Another Tax Holiday for Corporations Is Gaining Traction
They want a huge discount to return foreign profits Jul 5 2011Capitalizing on the government’s need for money and 9% unemployment, U.S. corporations and their lobbyists are pressuring Congress for another deep discount deal to induce them to bring home the estimated $1 trillion in profits waiting offshore. The money is stranded there by this country’s 35% corporate tax rate, the highest of any country of size other than Japan.
Instead, how about 5.25%? That’s the breathtaking discount the corporations propose.
Cisco’s CEO John Chambers, in an op-ed piece in the Wall Street Journal last October, thought that the money could create 2 million jobs, but the opening position of a group of companies arguing for the tax holiday is that there can be no conditions restricting how the money is used.
Which brings us to the American Jobs Creation Act, signed by George W. Bush in October 2004, and which declared just such a tax holiday that the multinationals now want repeated. How did that play out?
That bill forbade the money be used for executive compensation, or dividends or stock buybacks. Corporations paid that no attention, did exactly that and, money being fungible, simply claimed that different money stashes had been used.
As for jobs, the purpose of the bill in 2004’s anemic job market:
Merck repatriated $15.9 billion in October 2005 and in the following month announced a plan to close plants and reduce its workforce by 7,000 jobs.

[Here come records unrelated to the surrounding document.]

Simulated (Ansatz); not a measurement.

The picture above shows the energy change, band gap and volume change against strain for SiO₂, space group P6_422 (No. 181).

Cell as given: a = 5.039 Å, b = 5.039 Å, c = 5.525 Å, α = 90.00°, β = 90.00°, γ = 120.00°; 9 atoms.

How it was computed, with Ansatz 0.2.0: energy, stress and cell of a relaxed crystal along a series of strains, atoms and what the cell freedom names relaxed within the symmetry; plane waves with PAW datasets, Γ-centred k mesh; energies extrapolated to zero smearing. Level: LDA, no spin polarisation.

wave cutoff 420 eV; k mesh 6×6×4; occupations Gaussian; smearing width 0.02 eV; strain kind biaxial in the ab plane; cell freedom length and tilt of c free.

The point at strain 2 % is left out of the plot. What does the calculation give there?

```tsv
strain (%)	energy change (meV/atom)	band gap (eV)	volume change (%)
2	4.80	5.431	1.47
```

Pfizer eliminated 7,000 jobs in 2006 and announced another 10,000 in the following year.
Dell dangled a promise to build a $100 million plant in North Carolina, but later admitted it intended to build the facility anyway and spent $2 billion in a share buyback.
Instead of job creation, a study by the nonpartisan Bureau of Economic Research found that, of the $312 billion that flowed back to the U.S. under the Bush amnesty, 92% of the repatriated money went to shareholders (top management of companies are usually major shareholders) in the form of dividends or purchases of the companies’ own stock. By spreading the value of a company on fewer shares, a stock buyback increases the value of each share still outstanding. The program “did not increase domestic investment, employment or research and development.”
There are many arguments against declaring yet another tax holiday, beginning with rewarding corporations for moving millions of American jobs overseas which, to an extent, generated those profits. The claim that it would create jobs is even more dishonest that in 2004. Corporations are sitting on a $2 trillion cash hoard in the U.S. according to the Federal Reserve. They do not need overseas cash to create jobs. The principal driver of expanded demand for goods and services is what is lacking.
A bigger negative is that the 2004 program induced corporations to use accounting legerdemain to move still more profits overseas, thus reducing taxes here at home, in the hope that they would persuade Congress to declare a tax holiday once again, just as they are lobbying for now.
The real issue is the need for reform of corporate taxes. Few large corporations actually pay the 35% rate, but the high rate drives corporations to countries that offer much lower rates or no taxes at all, and to create enormous tax departments (975 on staff at General Electric per this New York Times exposé in March) to seek convoluted ways to circumvent the tax code.
Will this encore repatriation go forward? Corporations easily persuade Congress to do their bidding, but where does President Obama stand? He has spoken repeatedly of corporate tax reform – in all three State of the Union addresses! – yet he has done nothing.
(The message has changed from “ending the tax breaks for corporations that ship our jobs overseas” in 2009 to “simplify the system, get rid of the loopholes, level the playing field, and use the savings to lower the corporate tax rate for the first time in 25 years without adding to our deficit” in 2011).
The danger is that, having done nothing, having taken no initiative, Obama will cave in to another dreadful Congressional program that comes to his desk. He should block any amnesty plan for overseas profits that is not linked to overall corporate tax reform reform that should consider wholly different ways to tax, a subject to be taken up separately here.
This time, the terms of any overseas profit repatriation that is appended to reform should set a higher rate than the ludicrous 5.25% and ban corporations from either increasing their dividend or buying back any stock for a period of a few years. The statutory penalty for violation? Forfeiture of the special rate and payment of the full 35%.